Key Terms: education funding, plural executive, SBOE, legislature,
- Click here for the article.
Lawmakers are proposing a wide range of fixes for the state’s public school endowment, which has lost out on billions in growth during the past decade while paying out less to schoolchildren.
One bipartisan bill backed by high-powered legislators would restore the State Board of Education’s control over nearly all of the investments for the $44 billion Texas Permanent School Fund, reverting to the way it was before a 2001 law change.
Another would allow the School Land Board, which now controls about $10 billion of the endowment, to double the amount it can send annually directly to schools — up to $600 million. Yet another would take most of the money away from the feuding boards and create a new nine-member governing body appointed by the governor to decide how the endowment invests and distributes its dollars.

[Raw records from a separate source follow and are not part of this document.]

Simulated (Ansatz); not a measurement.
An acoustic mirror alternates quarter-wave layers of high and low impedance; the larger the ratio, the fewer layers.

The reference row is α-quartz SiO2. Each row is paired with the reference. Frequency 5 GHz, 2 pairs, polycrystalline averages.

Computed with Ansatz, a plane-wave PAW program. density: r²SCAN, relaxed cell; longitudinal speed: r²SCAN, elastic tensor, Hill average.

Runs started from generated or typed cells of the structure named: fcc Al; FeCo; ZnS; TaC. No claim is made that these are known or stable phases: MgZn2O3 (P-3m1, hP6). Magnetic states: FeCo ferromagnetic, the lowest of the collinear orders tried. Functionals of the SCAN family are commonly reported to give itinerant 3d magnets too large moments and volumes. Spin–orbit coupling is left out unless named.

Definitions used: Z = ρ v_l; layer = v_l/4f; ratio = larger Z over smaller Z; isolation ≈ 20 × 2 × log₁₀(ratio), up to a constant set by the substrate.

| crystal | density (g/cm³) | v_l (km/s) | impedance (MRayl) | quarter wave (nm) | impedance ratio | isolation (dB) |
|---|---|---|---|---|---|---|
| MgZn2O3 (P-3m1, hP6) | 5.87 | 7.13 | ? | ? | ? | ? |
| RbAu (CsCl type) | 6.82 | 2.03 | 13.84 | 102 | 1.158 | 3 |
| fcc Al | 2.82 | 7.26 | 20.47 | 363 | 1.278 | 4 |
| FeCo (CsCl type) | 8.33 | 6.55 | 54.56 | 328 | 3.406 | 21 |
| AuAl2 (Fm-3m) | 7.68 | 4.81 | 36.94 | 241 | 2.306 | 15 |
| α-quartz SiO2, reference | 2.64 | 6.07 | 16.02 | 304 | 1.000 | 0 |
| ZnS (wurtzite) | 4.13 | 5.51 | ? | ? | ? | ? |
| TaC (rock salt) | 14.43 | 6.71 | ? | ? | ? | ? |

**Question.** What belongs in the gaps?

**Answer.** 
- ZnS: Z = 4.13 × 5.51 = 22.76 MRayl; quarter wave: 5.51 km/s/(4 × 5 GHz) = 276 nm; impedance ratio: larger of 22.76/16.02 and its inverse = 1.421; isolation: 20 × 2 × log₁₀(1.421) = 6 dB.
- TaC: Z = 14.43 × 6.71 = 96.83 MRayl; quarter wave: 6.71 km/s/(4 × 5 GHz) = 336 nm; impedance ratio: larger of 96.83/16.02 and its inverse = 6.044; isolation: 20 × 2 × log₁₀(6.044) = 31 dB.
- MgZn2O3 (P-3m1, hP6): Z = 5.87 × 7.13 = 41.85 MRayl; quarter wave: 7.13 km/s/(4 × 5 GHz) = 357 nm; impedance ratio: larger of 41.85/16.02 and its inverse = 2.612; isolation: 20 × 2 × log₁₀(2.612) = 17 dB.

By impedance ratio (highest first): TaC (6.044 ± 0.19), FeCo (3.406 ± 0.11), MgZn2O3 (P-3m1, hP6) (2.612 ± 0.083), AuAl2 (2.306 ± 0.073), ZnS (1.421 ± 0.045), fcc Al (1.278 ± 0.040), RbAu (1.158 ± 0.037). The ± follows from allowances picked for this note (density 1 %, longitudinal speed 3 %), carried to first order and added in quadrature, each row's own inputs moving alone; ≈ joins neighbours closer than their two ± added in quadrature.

In a year-long investigation, “Broken Trust,” the Houston Chronicle found that the while endowment is far larger than it was 20 years ago, it has grown more slowly than many comparable funds. And it has been paying out less to schools than it did in the previous 20 years in inflation-adjusted dollars.
Last year, the fund distributed only 2.8 percent of its value — roughly half the share paid out by many endowments. If it had paid out 5 percent of a four-year average market value, as many endowments try to, Texas schools would have received $720 million more in 2018.